Summer 2013 (27.2) Response

A Response to Martti Koskenniemi’s Review of Humanity’s Law

Response to Martti Koskenniemi’s Review of Humanity’s Law (Oxford: Oxford University Press, 2011), 320 pp., $35 cloth.

In his review of Humanity’s Law in the Fall 2012 issue of this journal, Martti Koskenniemi invokes Carl Schmitt’s notion of sham universalism, presenting my account of the rise of human-centered discourse in international law as a fable of liberal cosmopolitanism, which purports to endow a set of contestable values with historical inevitability and global reach. According to Koskenniemi: “In the last years of the twentieth century . . . the language of universal humanity spread throughout diplomacy and international institutions. The cost of this has been the abstraction of political discourse. . . . The language of the universal also tends to lift the speaker’s values to an altogether exalted position—as the position of “humanity”— suggesting that the political game was over before it even began.”

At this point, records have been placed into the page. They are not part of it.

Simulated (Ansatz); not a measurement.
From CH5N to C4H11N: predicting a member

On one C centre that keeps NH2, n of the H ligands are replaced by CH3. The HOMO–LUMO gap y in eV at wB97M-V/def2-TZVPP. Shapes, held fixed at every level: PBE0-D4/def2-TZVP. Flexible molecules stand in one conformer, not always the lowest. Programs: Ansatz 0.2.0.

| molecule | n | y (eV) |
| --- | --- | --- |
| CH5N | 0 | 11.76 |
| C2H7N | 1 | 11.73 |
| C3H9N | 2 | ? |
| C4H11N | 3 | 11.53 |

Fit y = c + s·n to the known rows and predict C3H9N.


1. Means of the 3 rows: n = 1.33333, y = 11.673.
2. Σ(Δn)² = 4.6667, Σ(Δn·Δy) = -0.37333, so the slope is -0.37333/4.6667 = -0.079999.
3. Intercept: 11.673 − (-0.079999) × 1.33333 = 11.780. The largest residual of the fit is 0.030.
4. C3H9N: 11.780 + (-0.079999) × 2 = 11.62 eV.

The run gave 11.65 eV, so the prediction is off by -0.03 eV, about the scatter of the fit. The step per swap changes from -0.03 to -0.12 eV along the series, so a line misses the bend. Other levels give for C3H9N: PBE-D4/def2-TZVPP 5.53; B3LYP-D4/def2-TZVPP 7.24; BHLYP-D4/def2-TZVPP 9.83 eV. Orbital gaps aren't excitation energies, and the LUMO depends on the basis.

But this is not the book that I wrote. I set out not to praise humanity law but to understand the phenomenon that Koskenniemi admits, in the passage just cited, is real— that is, the ascendancy of humanity-based discourse “in diplomacy and international institutions.” I sought to identify the roots of this discourse, to elucidate its specific politics and the agents that propagate it, and to outline the emerging framework of law that sustains its authority and enables its enforcement. Far from operating at a level of abstraction that claims to transcend political struggle, Humanity’s Law is preoccupied with bringing down to earth a way of framing political conflict that has often been presented as an impersonal universal force, especially by some of its advocates. My point is that we need to pay attention to human-centered legal discourse because of and not despite its role in politics, given that it is being used by a variety of actors, parties, and movements to make specific claims with an impact on global governance.

Chapters two and seven specifically engage with and criticize cosmopolitan thinkers and others who fail to recognize the particulars of this new subjectivity, and its dilemmas and tensions. Thus, in chapter two (p. 30) I distinguish my thinking from those, such as Anne Peters, who see in humanity a contemporary “universalism” or new “Grundnorm” for the international legal system. I also express skepticism about the use of humanity law discourse as a placeholder for a progressive philosophy of history, where “the emergence of humanity law discourse is itself a sign of . . . the promise that we may someday see a ‘one-law’ world.” Hence, also, my differences with those who casts these legal developments as a dynamic of progress.

Yet, despite my explicit criticisms of such positions, Koskenniemi claims that I am telling a linear and progressive narrative, a “Whig history of international legalism from the Treaty of Westphalia to contemporary human rights law.” Contrast this with what I actually wrote, that “unlike many accounts of international law and politics, the story told here does not depict current humanity law as the culmination of the state-centric Westphalian narrative.”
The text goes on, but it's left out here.